It's not a big deal. I've had a .so domain for a decade and have only had to use a different email a couple times.

There is a different danger however — after about 8 years the annual fee went from about $15 to $60.


> It's not a big deal. I've had a .so domain for a decade and have only had to use a different email a couple times

That is exactly the point krageon is making. If you have a .so domain (or .earth like me), you need to have a backup at least, so you can still access things like a normal human. My @gmail.com address have been used for this, but seems I'm gonna have to get yet another domain with a normal tld so I can stop using the gmail one for when .earth is not correctly accepted.


Price changes are a concern indeed. But I think if you get something form your country, or a .org, it should be mostly fine.

I've had the same .org domain for around 15 years now. Except for the coup we've seen last year where somebody tried to buy it privately (thankfully averted, I believe), I've see no price hike over time.


> if you get something form your country ...

That part is probably not a good bet, as life can go in unexpected directions.

Some country providers (eg .eu) only provide service to their citizens, so if you move country or otherwise become "not a citizen" they'll terminate your domain. As happened recently to the UK holders of .eu domains. :/

Probably better to pick a .net/.com/.org domain, for (hopefully) longer term stability.


.eu is not a country. .co.uk holders were unaffected by Brexit. meanwhile .org had price caps removed and was nearly sold off to private capital on the promise of "we promise that for the first decade we will only raise prices by 10%/yr". I'm not so sure that a legacy TLD is a better bet than a ccTLD with a similar record of stability when we get into these long term long tail events.

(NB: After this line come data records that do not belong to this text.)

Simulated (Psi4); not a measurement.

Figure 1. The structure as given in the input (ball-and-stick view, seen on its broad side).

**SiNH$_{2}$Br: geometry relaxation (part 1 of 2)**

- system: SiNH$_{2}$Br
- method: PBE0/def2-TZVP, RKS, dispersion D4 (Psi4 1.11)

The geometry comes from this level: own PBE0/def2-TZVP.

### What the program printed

Also .org falls under US influence, which may not have worked out so well had you been making this decision in Ukraine a decade ago


.eu is classified as a ccTLD [0], not gTLD by IANA, so for the purpose of this discussion it is one - and the registrar for it (EURid) requires ciitzenship of one of the member states to hold .eu domain. EU citizens living the UK can have .eu names, but no-longer-EU-citizens of UK do not.

Very much agreed on .org.

[0] https://www.iana.org/domains/root/db/eu.html [1] https://eurid.eu/en/register-a-eu-domain/brexit-notice/


> Also .org falls under US influence, which may not have worked out so well had you been making this decision in Ukraine a decade ago

Ahhh, hadn't realised that. Though I'd suspect .com and .net would be in the same position as .org in that respect.


Things like .rocks, .guru, .club, and all those other recent gold-rush gTLDs have been a disaster from the spam standpoint*. It doesn't help that some registrars are complicit via allowing massive bulk name purchases, so I see zillions of somebody@{random-word-1}{random-word-2}.goldrush addresses, all with valid DKIM/DMARC.

* Not to mention phishing. Is that link going to foobank dot com or foobank dot club?


Ironically enough, .email is considered a spammy TLD according to the Spamhaus TLD check.


Is .dev or .io considered a well-known gTLD by now? I’m in process of setting up email for my .dev domain.



> [2] http://www.thedarksideof.io

Wow, didn't know this story. Imperialism at its finest from the Anglo-saxon world (well, actually started by the French with slavery but that was >200 years ago, I found way worse the decisions took 50 years ago).


.io isn't a gTLD at all, it's a ccTLD belonging to British Indian Ocean Territory (which I find to be bullshit, since those islands have no permanent inhabitants).

That said, there are ccTLDs which behave more like gTLDs (like .io, .me, .fm, .gg, .cd) and are treated as such across much of what you do online, but whether that'll impact your email delivery depends on who you communicate with and how they treat spam.


> .io isn't a gTLD at all, it's a ccTLD belonging to British Indian Ocean Territory (which I find to be bullshit, since those islands have no permanent inhabitants).

That's not strictly true - British Indian Ocean Territory has permanent inhabitants, just not any native ones (never had had them, really - it was uninhabited until 1793). US military Diego Garcia base is there...

It's bullshit for other reasons, and expulsion of Chagossians to build the base is a tragedy - but not due it being empty territory (it's not).


Well they did until the British exiled them all to build a US naval base on Diego Garcia. And they would very much like to return home. The UK courts have ruled in favour of the Chagossians, but they are consistently ignored by the UK and US governments.


Do not use .dev, some companies are using .dev for internal dev hosts and might be blocking on DNS level all external dev addresses.


The sysadmins at these companies must be laid off right now. Same with Windows admins using .local for their AD domain name, now you shot yourself in the foot never being able to sign some services with globally trusted certificates.


What? Many of these domains date back to when there were like 10 gTLDs and adding a new one was a rare event.


This doesn't mean you've ever been able to get signed certificates for nonexistent TLDs. If a TLD were to stop existing i would excuse the administrators who set up their systems under that domain, but if you're setting anything up that isn't under an available TLD you're doing it wrong.


RFC2606 dates to 1999, so they've had a little time to migrate. tl;dr: .test .example .invalid .localhost


I have a .is and .co that I hope are considered well-known .


Only if you are Icelandic or Colombian (respectively).


This is true, I bought a .club domain and had to realise that some providers classify it as spam.